Luxembourg Philharmonic

Gustavo Gimeno in conversation with Matthew Studdert-Kennedy (Head of the Artistic Planning Division, Philharmonie Luxembourg) – “I felt at home from the beginning”

MSK: By the end of the 2018/19 season, you will have conducted more than 100 concerts with the Orchestre Philharmonique du Luxembourg, in ten different countries, playing a huge repertoire from Carl Philipp Emanuel Bach to Gustav Mahler and you will have released seven discs. Do you feel at home yet?
GG: I am! When I hear these numbers, I am surprised because, in a way, it feels somehow still «fresh» in the positive sense of the word, we are still discovering repertoire, growing, finding goals for the future. Despite the numbers, we are in the first steps of our collaboration but with an already a well-documented past. It feels substantial already.
I often surprise myself realizing how well I know the orchestra. I have the feeling my gestures are better understood, I realized that we know each other very well: the musicians understand what I mean with just a glance. But I have to say that I felt at home from the beginning.

MSK: I read an interview many years ago with a famous Music Director who claimed that when he returned to his orchestra, he knew them so well he could tell what the orchestra had been doing since the last time they had worked together. Does it feel that subtle?Not exactly. GG: We have our sound together, which we find again after a few minutes of rehearsal. The orchestra is my instrument. I can’t tell the sound is different after some weeks apart, but I know we have our own identity.

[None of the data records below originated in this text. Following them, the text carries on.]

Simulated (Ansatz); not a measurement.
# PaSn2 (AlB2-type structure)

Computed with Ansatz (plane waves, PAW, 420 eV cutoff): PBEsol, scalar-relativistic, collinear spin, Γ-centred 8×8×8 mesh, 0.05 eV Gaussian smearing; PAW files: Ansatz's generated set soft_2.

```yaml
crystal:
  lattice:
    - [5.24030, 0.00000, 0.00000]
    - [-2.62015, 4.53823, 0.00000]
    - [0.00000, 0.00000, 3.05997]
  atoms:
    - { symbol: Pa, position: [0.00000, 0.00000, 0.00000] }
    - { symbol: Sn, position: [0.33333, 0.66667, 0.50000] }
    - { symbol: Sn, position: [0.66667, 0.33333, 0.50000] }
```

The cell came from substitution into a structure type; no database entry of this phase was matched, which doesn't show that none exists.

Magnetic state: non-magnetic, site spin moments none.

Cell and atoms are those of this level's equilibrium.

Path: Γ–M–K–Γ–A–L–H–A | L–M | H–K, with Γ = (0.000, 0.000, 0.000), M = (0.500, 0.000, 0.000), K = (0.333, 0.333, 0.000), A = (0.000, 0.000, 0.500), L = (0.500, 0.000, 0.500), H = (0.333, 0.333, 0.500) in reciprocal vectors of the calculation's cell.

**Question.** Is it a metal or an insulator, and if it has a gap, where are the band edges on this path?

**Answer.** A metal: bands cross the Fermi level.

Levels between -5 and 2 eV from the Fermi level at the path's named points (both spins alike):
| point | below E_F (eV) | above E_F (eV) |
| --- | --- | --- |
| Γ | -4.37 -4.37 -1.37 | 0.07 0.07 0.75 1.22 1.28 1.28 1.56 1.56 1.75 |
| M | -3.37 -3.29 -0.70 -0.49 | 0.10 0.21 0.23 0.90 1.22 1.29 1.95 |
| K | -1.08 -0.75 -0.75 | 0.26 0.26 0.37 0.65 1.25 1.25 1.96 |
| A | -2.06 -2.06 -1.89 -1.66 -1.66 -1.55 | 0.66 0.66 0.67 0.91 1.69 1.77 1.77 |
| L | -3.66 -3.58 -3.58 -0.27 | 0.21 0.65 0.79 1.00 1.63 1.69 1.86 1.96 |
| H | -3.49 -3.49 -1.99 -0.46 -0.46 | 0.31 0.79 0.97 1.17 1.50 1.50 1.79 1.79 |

MSK: What can you tell us about the program next season?
GG: The growth and development continues in several directions. One is the late romantic repertoire, Mahler and Bruckner. We will enjoy working on Mahler’s Symphony N° 3, it is a very important project. We didn’t perform any Bruckner in 2018/19, coming back to him will be very rewarding. We learn a lot about sound and about his music, which is always a miracle and a mystery.
We will make our third Verdi opera (Macbeth, after Simon Boccanegra and Rigoletto) and join together Schubert and Rossini on one programme. Rossini is not only great music, but it’s also very good for the culture of the orchestra.The musicians really enjoy accompanying singers, playing this refined and «transparent» music, which leads me to Schubert who is a wonderful composer too. The touring activities continue: in September, we will go to South America our first intercontinental tour. It is one further proof of what we are covering together!

MSK: You will premiere the new violin concerto from Francisco Coll in February 2020. How did this commission come about?
GG: I advised the violinist Patricia Kopatchinskaja to listen to the music of Francisco Coll and she found it so good that she talked about commissioning a new piece. We were touring together in Valencia and the composer was in town the night of our concert. The two met and she was so impressed by his personality and his music that we’ve officially commissioned a new violin concerto.
Sir Simon Rattle, who was already interested by the composer, soon joined the commission with the London Symphony Orchestra, and then several orchestras. We now have the big plan to record a disc with only music of Francisco Coll, which will be the first.

MSK: Across the season we will have two Artists in residence at the Philharmonie, Isabelle Faust and Daniel Harding. What can you say about them?
GG: I admire them both. They have a wonderful instinct but are also extremely intelligent musicians. They are very conscious of the way they do things without being distant or too analytic. They put the understanding of the music at the service of the performance. I always listen to their recordings when I study a work.
I used to talk about Isabelle Faust with Claudio Abbado, who was also a mentor of Daniel Harding. Abbado, without always being aware of it, brought people together. I’m now friends with many musicians who I’ve met through him.

MSK: 2020 will be an important year for two composers, Ludwig van Beethoven and Gustav Mahler.
GG: Beethoven is a composer I love and conduct regularly. I was a student in Amsterdam when the complete cycle of the Mahler’s symphonies was given there. I couldn’t afford to go to every concert but in front of the Concertgebouw, a big screen was set up to broadcast live the concerts and the morning rehearsals. It was there, the first time I saw Abbado conducting (Mahler’s Fifth Symphony), a moment I will never forget.